Euro zone sovereign bond yields soared and the euro dipped on Thursday after the European Central Bank said it plans to end its bond buying programme in the third quarter in a surprise move.

Bond yields in Italy, a key beneficiary of the ECB's bond buying stimulus, surged over 20 basis points and German bond yields surged to three-week highs -- more than unwinding falls since Russia's Feb.24 invasion of Ukraine.

Europe's single currency rose initially, but that proved short-lived, and stock markets remained deep in the red.

The move came as a surprise as investors had not anticipated any big policy announcements given the uncertainty unleashed by the war in Ukraine.

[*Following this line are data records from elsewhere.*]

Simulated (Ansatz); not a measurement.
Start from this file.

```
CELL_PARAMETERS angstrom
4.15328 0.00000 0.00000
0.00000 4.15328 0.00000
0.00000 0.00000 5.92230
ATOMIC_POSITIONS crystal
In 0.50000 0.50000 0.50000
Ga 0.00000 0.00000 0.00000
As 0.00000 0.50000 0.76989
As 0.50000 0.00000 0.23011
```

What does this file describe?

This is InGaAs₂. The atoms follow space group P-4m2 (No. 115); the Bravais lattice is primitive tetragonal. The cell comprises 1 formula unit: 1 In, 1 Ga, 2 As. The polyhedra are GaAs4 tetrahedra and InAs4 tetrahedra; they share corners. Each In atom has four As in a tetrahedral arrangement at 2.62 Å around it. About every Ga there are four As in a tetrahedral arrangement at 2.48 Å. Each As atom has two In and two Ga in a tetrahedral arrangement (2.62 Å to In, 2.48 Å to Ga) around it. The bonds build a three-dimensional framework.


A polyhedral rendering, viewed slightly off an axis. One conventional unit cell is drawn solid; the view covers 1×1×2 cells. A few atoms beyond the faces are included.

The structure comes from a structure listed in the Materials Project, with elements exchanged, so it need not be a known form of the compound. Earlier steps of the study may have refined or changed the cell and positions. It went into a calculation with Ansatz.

The ECB said purchases during the third quarter under the conventional Asset Purchase Programme (APP), would be smaller than previously planned and would end in the third quarter depending on economic data.

The bank raised its inflation projections while cutting its growth outlook given the rise in commodity prices.

The ECB noted that adjustments in interest rates will take "some time" after bond purchases end and would be "gradual."

Germany's two-year yield, sensitive to interest rate expectations, rose more than 17 bps to -0.35% as traders ramped up bets on ECB rate hikes.

Germany's five-year bond yield turned positive for the first time since Feb 28, and 10-year yields rose as much as 10 bps to 0.30%, the highest since Feb 16.

Euro zone money markets moved to price in 45 bps of ECB hikes by December, versus 35 bps before the ECB decision and brought forward bets on a first, 10 basis-point hike to July, compared with September before the decision.

"The fact that tapering is proceeding apace is a sign that the bar is high for the ECB to put normalisation off," said Antoine Bouvet, senior rates strategist at ING, adding that ECB forecasts are consistent with the bank's policy rate rising to 0% next year from -0.50% currently.


The most eye-popping moves were in Italy, where two-year yields were last up 21 bps at 0.19%. They had been as low as -0.05% earlier on Thursday.

The closely-watched gap between Italian and German 10-year yields, effectively the risk premium on Italian debt, rose to as high as 162 bps from around 150 bps before the meeting.

"Rates are right to jump, and in particular in the periphery where the (spread) tightening seen since the start of the war in Ukraine was premised on delayed ECB normalisation," Bouvet said.

"This assumption has been proven wrong, we're back on a widening path."

A key market gauge of long-term euro zone inflation expectations dropped sharply after the decision, to as low as 2.05% from nearly 2.16% earlier on Thursday.

"For the time being (the ECB) are choosing to look through some of the uncertainty created by the war. The more immediate impact will be the rise on inflation and we could get inflation above 6%, which means the risks of entrenched inflation expectations," said Marchel Alexandrovich, European economist at Saltmarsh Economics.

The euro rebounded more than half a percent after the ECB statement, but slipped back. It was last down 0.5% at $1.10.

Euro zone stocks fell to fresh session lows following the ECB statement and were down 1.7%, while a gauge of the bloc's banking stocks was 2.25% lower.